Payette either had to formally resign the position, or Trudeau would be forced to contact Canada’s Head of State, (Queen Elizabeth II) and formally ask her to remove Payette. Payette chose to resign, avoiding a possible constitutional crisis.
On Wednesday January 27, the report was released to the public through a Freedom of Information Act request, and despite being heavily redacted, showed the stress and struggle that occurred in the Governor Generals office. Forty three people in the office reported to have had a “hostile or negative” experience working for the government, and less than 10 reported “positive or neutral” feelings. Many employees reported that they had to take paid leave in order to get away from the abuse. There were also reported cases of physical abuse brought on by Payette.
Payette’s Press Secretary reported that no one had ever gone to the Human Resources (HR) department to lodge any formal complaints as a showing of the scandal being overblown, but many said the issue with that was the HR office was a “closed loop” because any complaints that went to HR would go to Payette’s secretary, Assunta Di Lorenzo, a long time friend of Payette’s (who has also since resigned from her position) who would take the reports right to her.
Prime Minister Trudeau is also facing scrutiny for the hiring of Payette. When it came time for Trudeau to pick a new Governor General, he had the option of assistance from a council set up by his predecessor, Stephen Harper, to help with the vetting process. Trudeau decided to forgo the council in favour of Payette, who had been inquiring about a representative job in government. Trudeau wanted Payette because she held many demographics Trudeau admired. She was a female astronaut, of which Trudeau liked for his desire to get more women into science, technology, engineering, and mechanics jobs, and has a French-Canadian background.
In the wake of her resignation and the earlier WE Charity scandal, which also consisted of vetting issues, questions have been brought about the Trudeau governments on their vetting abilities. Much like in the WE Charity scandal, Trudeau also stood by the vetting process in this case, stating “Obviously the vetting process that was in place was followed, but obviously we’re going to also look at ways we can strengthen and improve the vetting process for high-level appointments.” Payette had to previously document instances of being let go from a position for conduct reasons.
Trudeau also avoided formally apologising to Rideau Hall staffers and Canadians by saying that his government believes that all Canadians are intitled to a workplace “that are free and safe from harassment and in which people can do their important jobs in safety and security.”
Until a new Governor General can be found, Chief Justice of Canada Richard Wagner will assume the role of acting Governor General. A new Governor General may need to be found quickly, as there are rumours that minority government Liberals under Trudeau are contemplating an election for some point this year, and since a PM needs to go to the Governor General to dissolve Parliament, Trudeau will likely want to have his choice installed before making the decision to call an election.

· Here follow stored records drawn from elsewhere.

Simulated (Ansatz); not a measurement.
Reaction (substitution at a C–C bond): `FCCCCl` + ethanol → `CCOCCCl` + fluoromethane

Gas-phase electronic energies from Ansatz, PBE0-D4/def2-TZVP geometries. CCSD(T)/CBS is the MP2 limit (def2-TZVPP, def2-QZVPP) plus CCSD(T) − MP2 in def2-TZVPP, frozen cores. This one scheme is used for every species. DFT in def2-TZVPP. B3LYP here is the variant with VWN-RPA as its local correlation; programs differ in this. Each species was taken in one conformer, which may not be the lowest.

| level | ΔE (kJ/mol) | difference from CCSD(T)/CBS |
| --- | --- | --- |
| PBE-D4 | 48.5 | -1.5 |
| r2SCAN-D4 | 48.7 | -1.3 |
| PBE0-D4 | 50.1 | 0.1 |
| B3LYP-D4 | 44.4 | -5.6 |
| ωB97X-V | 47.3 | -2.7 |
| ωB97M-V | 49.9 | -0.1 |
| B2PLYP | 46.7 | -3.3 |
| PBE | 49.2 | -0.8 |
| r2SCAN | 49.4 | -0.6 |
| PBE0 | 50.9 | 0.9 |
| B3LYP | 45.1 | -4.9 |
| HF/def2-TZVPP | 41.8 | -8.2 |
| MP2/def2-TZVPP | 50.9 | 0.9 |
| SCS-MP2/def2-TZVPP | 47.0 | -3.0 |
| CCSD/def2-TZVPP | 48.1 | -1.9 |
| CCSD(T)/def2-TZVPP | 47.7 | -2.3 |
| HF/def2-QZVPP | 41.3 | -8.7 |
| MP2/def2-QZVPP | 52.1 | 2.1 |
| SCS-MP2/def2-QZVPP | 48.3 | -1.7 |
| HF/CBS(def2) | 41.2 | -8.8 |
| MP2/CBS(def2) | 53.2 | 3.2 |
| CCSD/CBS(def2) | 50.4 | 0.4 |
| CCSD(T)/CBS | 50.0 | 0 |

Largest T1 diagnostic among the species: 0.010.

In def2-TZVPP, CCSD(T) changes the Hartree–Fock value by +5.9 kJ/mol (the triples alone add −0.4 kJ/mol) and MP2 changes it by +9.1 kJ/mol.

There are already think pieces on the internet about who should be the next Governor General, with everyone from non-serious answers like Ryan Reynolds, to the recently abdicated Prince Harry. The next Governor General will have to foster a new working environment in Rideau Hall, because with the Governor General’s position being the highest office in Canada, and the scrutiny that will come with the choice after this most recent scandal—there is little room for error.